Some of you asked yesterday for more on the sapphires that Queen Margrethe II of Denmark wore at this weekend’s Norwegian Silver Jubilee, and I’m more than happy to oblige. Here’s a look at various sapphire pieces from the collection of Queen Alexandrine of Denmark, grandmother of the current queen.
This versatile set consists of at least three major pieces: a necklace, earrings, and a large brooch. The necklace is adjustable; sections can be removed to make it longer or shorter. Queen Margrethe has in the past used some of the removed sapphire elements as hairpins. She’s also worn the necklace with an additional marquise-shaped sapphire and diamond pendant. The entire set comes from Queen Alexandrine, and it’s often speculated that it has Russian origins. That would make sense — Alexandrine’s mother, Anastasia, was born a Romanov grand duchess. When Alexandrine owned these sapphires, some of them were mounted in a large corsage ornament, which was broken up to create the set now worn by Margrethe.

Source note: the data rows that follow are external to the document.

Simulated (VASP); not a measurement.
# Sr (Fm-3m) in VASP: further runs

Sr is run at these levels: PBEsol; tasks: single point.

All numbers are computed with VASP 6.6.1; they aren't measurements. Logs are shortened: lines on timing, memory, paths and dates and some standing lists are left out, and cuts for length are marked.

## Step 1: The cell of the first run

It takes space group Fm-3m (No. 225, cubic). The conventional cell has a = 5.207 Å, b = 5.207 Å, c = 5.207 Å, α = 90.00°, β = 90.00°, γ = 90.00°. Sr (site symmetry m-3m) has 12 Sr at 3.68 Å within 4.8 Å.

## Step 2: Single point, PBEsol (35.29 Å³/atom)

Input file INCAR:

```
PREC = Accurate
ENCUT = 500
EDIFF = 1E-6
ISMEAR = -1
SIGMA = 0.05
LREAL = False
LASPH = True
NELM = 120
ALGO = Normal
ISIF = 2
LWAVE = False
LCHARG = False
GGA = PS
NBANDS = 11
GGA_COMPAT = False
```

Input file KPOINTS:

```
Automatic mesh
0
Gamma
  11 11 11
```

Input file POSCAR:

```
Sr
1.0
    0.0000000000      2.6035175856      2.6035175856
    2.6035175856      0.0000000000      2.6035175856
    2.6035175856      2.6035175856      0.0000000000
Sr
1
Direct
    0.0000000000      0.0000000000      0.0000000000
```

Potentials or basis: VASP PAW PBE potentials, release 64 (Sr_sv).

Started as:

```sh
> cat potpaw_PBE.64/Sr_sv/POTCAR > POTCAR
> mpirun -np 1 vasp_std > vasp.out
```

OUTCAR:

This tiara of diamonds and sapphires was inherited by the other major branch of the current Danish royal family: the family of Alexandrine’s younger son, Prince Knud. The tiara was worn by his wife, Princess Caroline-Mathilde, as well as his daughter, Princess Elisabeth. Eventually it ended up in the collection of their younger son, Count Christian of Rosenborg, and it was worn frequently by his wife, Countess Anne-Dorte. Both Christian and Anne-Dorte have recently died, and it’s presumed that the tiara was inherited by their daughters, but I don’t think any kind of official announcement about the inheritance of the jewel has been made. The tiara was originally convertible, able to be worn as both a diadem and a necklace. I’ve read that the piece originally belonged to Alexandrine’s mother, Grand Duchess Anastasia, but I’m not sure that’s ever been confirmed.
This brooch from Alexandrine’s collection is worn today by Princess Marie; it was previously worn by Marie’s mother-in-law, Queen Margrethe. The piece can be worn as a pendant on a necklace or as a brooch; its pendant drop can also be removed. The piece’s origins are apparently not known, but Alexandrine wears the brooch in portraits that date to the turn of the 20th century.